Multiple currencies, Euromarkets, differential taxation and barriers to financial flows are the distinguishing features of international finance. Of these the multiple currency factor, and the attendant issue of exchange rates, has received considerable attention in recent years.
An exchange rate represents the relationship between two currencies. Presently, the system of direct quotes is used in India in which the exchange rates are quoted as number of rupees per unit (or per 100 units in some cases) of foreign currency.
In the foreign exchange market a spot rate refers it the rate applicable to transactions in which settlement (i.e. delivery) is two business days after the date of transactions.
Forward transaction is also possible in which the rate is fixed today but settlement is at some specified date in the future. Such rates are called forward rates.
Forward rates will in general be different from spot rates. With the direct system of quotations, the foreign currency is said to be at forward premium (discount) when the forward rate is greater than (smaller than) the spot rate.
The foreign exchange market is the largest financial market in the world. It is primarily an over the counter market.

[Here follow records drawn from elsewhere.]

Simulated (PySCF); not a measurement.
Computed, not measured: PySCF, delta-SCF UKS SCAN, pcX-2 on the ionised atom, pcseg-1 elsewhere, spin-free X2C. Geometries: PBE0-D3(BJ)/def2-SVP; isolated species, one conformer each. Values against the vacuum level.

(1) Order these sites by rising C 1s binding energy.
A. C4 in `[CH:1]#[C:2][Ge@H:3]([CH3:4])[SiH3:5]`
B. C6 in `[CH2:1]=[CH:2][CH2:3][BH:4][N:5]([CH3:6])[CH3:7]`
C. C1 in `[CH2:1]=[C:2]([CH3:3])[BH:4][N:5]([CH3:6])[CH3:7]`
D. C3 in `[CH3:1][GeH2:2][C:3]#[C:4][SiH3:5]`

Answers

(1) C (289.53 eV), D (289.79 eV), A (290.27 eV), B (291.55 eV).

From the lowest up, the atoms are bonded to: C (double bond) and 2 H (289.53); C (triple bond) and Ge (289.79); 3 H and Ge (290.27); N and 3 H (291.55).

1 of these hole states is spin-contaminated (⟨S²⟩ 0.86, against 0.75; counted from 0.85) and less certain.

The major sources available to an Indian firm for raising foreign currency finance are: foreign currency term loans from financial institutions, exports credit schemes, external commercial borrowings, euro issues and foreign domestic issues.
Financial institutions provide foreign currency term loans for certain purposes. The periodical liability for interest and principal remains in the currency/currencies of the loan/s and is translated into rupees at the prevailing rate of exchange.
Export credit agencies have been established by the governments of major industrialized countries. Two kinds of export credit are provided: buyer’s credit and supplier’s credit.
Subject to certain terms and conditions, the Government of India permits firms to resort to external commercial borrowing.
Many Indian companies are raising funds by way of Euro issues and foreign domestic issues the two principal mechanisms used by Indian companies are the Depository Receipts mechanism and Euro convertible issues. The former represents in direct equity investment while the latter is debt with an option to convert it into equity.
Commercial banks and EXIM Bank provide export finance and Export Credit Guarantee Corporation provides insurance to exports.
In comparison with domestic trade, international trade presents special problems. In order to cope with these problems, international trade relies considerably on three major documents/instruments: trade draft, bill of lading and letter of credit.
There are three broad types of foreign exchange exposure: translation exposure, and economic exposure.
The two most commonly used devices for managing foreign exchange exposure in India are forward market contracts and financial swaps (interest rate swaps and currency swaps).
Demand and supply of a particular currency are the most important factors affecting its exchange rate. In general, if a country has an import surplus, its exchange rate is likely to depreciate; in case of export surplus, the rate is likely to go up. There are three classes of transactions on the foreign exchange market; purchases and sales for trading purposes speculative deals by professional dealers and protective movements by substantial holders. Professional dealers are willing to buy or sell currencies according to their estimate of that the future exchange rate is likely to be from those who want to sell or buy to hedge their position or eliminate the speculative elements in their transactions. There are protective movements of funds by multinational corporations to avoid losses. Domestic economic policies affecting the internal purchasing power of the currency concerned or, in other words, the relative inflation rates also affect the exchange rates. A country with a higher rate of inflation than other countries may witness a decline in the value of its currency relative to other currencies and vice versa.